Sunday 13 August 2017

Misrepresenting Halliday On Hypotaxis [2]

Fawcett (2010: 30):
There is a further problem about the proposed relationship of 'hypotaxis'. This is the question of what it actually means to say that the relationship is one of 'dependency without embedding'. The answer lies in Halliday's use of the terms 'modifier' and 'head' (IFG p. 217) to describe the relationship. Essentially, the relationship of 'hypotaxis' is the same the traditional 'modifier-head' relationship in a unit. The only differences are that Halliday narrows the definition, such that (1) each element must be filled by the same unit, and (2) the relationship between each element and the sister elements on either side of it is always the same. (And neither of these is the case, it can be argued, for the relationships between the modifiers and the head in the English nominal group, for which see Section 10.2.5 of Chapter 10.) Thus, despite this narrowing of the definition, 'hypotaxis' is still a relationship between sister elements — and this, you will recall, is essentially what a 'multivariate' structure is. So the distinction between 'multivariate' and 'univariate' structures is not in fact very clear.

Blogger Comments:

[1] To be clear, dependency is a relation between units of the same rank, whereas embedding is the functioning of a higher rank unit in the structure of a lower rank unit.  That is, dependency and embedding are mutually exclusive.

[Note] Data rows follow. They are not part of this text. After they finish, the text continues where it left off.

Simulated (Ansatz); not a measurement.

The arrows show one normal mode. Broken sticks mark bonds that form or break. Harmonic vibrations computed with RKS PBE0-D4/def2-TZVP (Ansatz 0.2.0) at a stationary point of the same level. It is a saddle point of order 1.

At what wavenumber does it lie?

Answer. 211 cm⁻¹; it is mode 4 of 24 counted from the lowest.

[2] This is misleading because it is not true.  Hypotaxis is not essentially the same as the traditional Modifier–Head relationship.  The Modifier–Head relationship in the nominal group additionally includes the relationship of subcategorisation.  Halliday & Matthiessen (2014: 388-9):
We now need to consider the structure of the nominal group from a different, and complementary, point of view; seeing it as a logical structure. This does not mean interpreting it in terms of formal logic; it means seeing how it represents the generalised logical-semantic relations that are encoded in natural language. These will be discussed in greater detail in Chapter 7; for the purposes of the nominal group we need to take account of just one such relationship, that of subcategorisation: ‘a is a subset of x’. This has usually been referred to in the grammar of the nominal group as modification, so we will retain this more familiar term here.
[3] This is misleading because it is not true.  The Modifier-Head relationship in the nominal group is not one in which 'each element must be filled by the same unit'.  Like all univariate structures, it is generated by the iteration of the same functional relationship.  Halliday & Matthiessen (2014: 390):
We refer to this kind of structure as a univariate structure, one which is generated as an iteration of the same functional relationship (cf. Halliday, 1965, 1979): α is modified by β, which is modified by γ, which is ... .

[4] This is only half true.  It is true that the Modifier-Head relationship in the nominal group is the iteration of the same functional relationship, subcategorisation, but the subcategorisations themselves vary according to the logico-semantic relations of expansion (elaboration, extension, enhancement) and projection.  See Halliday & Matthiessen (1999: 183).

[5] This is misleading because it is not true.  In the promised discussion, Fawcett misconstrues the Epithet/Head of the nominal group very bright as Thing.  This misunderstanding will be explained in more detail in the critique of section 10.2.5.

[6] This is misleading because it is not true.  A "relationship between sister elements" is not "essentially what a multivariate structure is"; it describes structure in general, whether multivariate or univariate, and within univariate, whether hypotactic or paratactic.

[7]  This is misleading because it is not true.  The distinction between multivariate and univariate structures is very clear and simple.  Continuing from the quote in [3] above, Halliday & Matthiessen (2014: 390) explain:
By contrast, the type of structure exemplified by Deictic + Numerative + Epithet + Classifier + Thing we call a multivariate structure: a configuration of elements each having a distinct function with respect to the whole.